Middle English Word of the Moment

Monday, April 6, 2009

Anglo-Norman petitions #1: O. of C. to the king.

Translation of a petition to the king (Richard II or Henry IV): O. of C. complains that a widow whose marriage was promised to him has remarried without licence, and asks that, in compensation, he receive the fine she will have to pay.

Please note: I have no qualifications in Anglo-Norman, or in fact in any form of French. The following translation is intended as a fun exercise, not a rigorous scholarly undertaking, and accuracy and finesse are in no way guaranteed.

Anglo-Norman Letters and Petitions V, p 3-4: O. de C. to the King.

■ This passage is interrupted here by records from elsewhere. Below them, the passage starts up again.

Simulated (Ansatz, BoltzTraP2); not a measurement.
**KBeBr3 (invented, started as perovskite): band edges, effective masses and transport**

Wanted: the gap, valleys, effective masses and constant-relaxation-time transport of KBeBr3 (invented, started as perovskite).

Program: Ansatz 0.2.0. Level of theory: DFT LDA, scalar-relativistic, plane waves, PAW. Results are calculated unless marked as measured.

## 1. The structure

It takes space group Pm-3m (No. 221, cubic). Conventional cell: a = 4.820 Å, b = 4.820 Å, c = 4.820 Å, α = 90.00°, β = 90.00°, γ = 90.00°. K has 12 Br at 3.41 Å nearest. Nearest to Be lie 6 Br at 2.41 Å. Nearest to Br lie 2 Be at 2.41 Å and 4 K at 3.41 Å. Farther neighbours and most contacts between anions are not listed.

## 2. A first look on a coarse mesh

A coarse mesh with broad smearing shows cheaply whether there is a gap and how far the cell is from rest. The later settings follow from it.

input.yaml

To the most excellent and most redoubtable lord, our lord the King, your poor subjet O. of C. humbly supplicates that, as it has pleased your most gracious lordship to write to A., once the wife of J. and now a widow, asking that she would take your said supplicant to be her husband; and as despite this she has taken a husband at her own will without your licence; and as she therefore must[1] pay a fine to you, most gracious lord, may it please your highness, since he[2] may not have the woman, to grant to him the fine that she must pay to you on account of having married without licence. In the name of charity.


Original text from Anglo-Norman Letters and Petitions from All Souls MS. 182, ed. M. D. Legge, Anglo-Norman Texts 3 (Oxford: Anglo-Norman Text Society, 1941). 3.

[1] “ele convient faire un fin ovec vous”: possibly “she has agreed to pay you a fine” instead, but lacking specific indication of her input - and because the rest of the petition implies that legal proceedings have not yet begun - I'm assuming that O. is referring to the usual fine imposed in such situations, rather than an agreement she has reached with authorities.
[2] Ie, your supplicant, me. The petitioners, so far as I've read, refer to themselves exclusively in the third person.